Cluster Scheduling Component Configuration

To use the resumable training feature, complete the Ascend Device Plugin Configuration, NodeD Configuration, and Volcano Configuration before using them.

Ascend Device Plugin Configuration

Select a modification mode based on the startup mode of the Ascend Device Plugin. When the rescheduling policy is enabled, an exception of the Ascend Device Plugin also triggers rescheduling upon a fault.

To start the Ascend Device Plugin component, perform the following steps:

Start in Binary Mode

  1. Open the device-plugin.service configuration file of the Ascend Device Plugin service.
    # The service configuration file is stored in this path by default.
    vim /etc/systemd/system/device-plugin.service

    Set volcanoType and autoStowing to true and modify the following information in bold:

    ...
    [Service]
    ExecStart=/bin/bash -c "/usr/local/bin/device-plugin -volcanoType=true -autoStowing=true ..."
    ...

    -volcanoType=true: Volcano must be used in the rescheduling scenario.
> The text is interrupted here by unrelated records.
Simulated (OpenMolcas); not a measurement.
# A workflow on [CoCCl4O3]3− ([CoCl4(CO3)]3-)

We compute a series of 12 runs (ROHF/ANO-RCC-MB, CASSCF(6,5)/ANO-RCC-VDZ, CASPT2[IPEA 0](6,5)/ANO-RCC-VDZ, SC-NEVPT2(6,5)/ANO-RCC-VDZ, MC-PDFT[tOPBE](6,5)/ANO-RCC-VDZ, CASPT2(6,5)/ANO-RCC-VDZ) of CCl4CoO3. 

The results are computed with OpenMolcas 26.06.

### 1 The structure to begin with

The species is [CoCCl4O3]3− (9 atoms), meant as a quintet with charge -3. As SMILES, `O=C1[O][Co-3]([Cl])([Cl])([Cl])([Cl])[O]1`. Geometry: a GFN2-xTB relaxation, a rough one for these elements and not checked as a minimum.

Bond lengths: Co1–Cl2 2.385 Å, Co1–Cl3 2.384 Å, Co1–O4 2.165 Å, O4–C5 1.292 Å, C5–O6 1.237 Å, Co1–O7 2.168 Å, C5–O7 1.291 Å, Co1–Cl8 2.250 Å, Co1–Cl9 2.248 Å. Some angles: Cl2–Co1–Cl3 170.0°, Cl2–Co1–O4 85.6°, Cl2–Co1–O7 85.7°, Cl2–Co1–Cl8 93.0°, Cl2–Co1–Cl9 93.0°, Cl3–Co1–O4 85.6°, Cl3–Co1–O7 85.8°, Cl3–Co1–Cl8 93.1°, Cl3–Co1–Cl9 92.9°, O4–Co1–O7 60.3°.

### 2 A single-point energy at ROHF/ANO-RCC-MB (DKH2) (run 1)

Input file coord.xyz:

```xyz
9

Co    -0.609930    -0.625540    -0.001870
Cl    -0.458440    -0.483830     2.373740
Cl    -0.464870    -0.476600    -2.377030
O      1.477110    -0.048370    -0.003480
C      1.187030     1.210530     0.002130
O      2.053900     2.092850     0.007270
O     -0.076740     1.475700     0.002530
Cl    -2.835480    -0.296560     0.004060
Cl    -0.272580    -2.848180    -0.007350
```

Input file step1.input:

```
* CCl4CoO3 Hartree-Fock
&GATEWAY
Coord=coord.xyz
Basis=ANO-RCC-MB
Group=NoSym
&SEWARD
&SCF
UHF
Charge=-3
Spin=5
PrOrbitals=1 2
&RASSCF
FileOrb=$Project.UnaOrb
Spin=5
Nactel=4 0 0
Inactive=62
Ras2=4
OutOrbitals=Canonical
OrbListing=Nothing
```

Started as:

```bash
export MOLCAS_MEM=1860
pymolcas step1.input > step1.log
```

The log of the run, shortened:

    -autoStowing=true: indicates whether to enable automatic management. The default value is true. If this parameter is set to false, automatic management is disabled. In this case, when the processor health status changes from unhealthy to healthy, or the network fault on the processor parameter plane is recovered, the processor is not automatically added to the schedulable resource pool. This feature applies only to the Ascend 910 AI Processors.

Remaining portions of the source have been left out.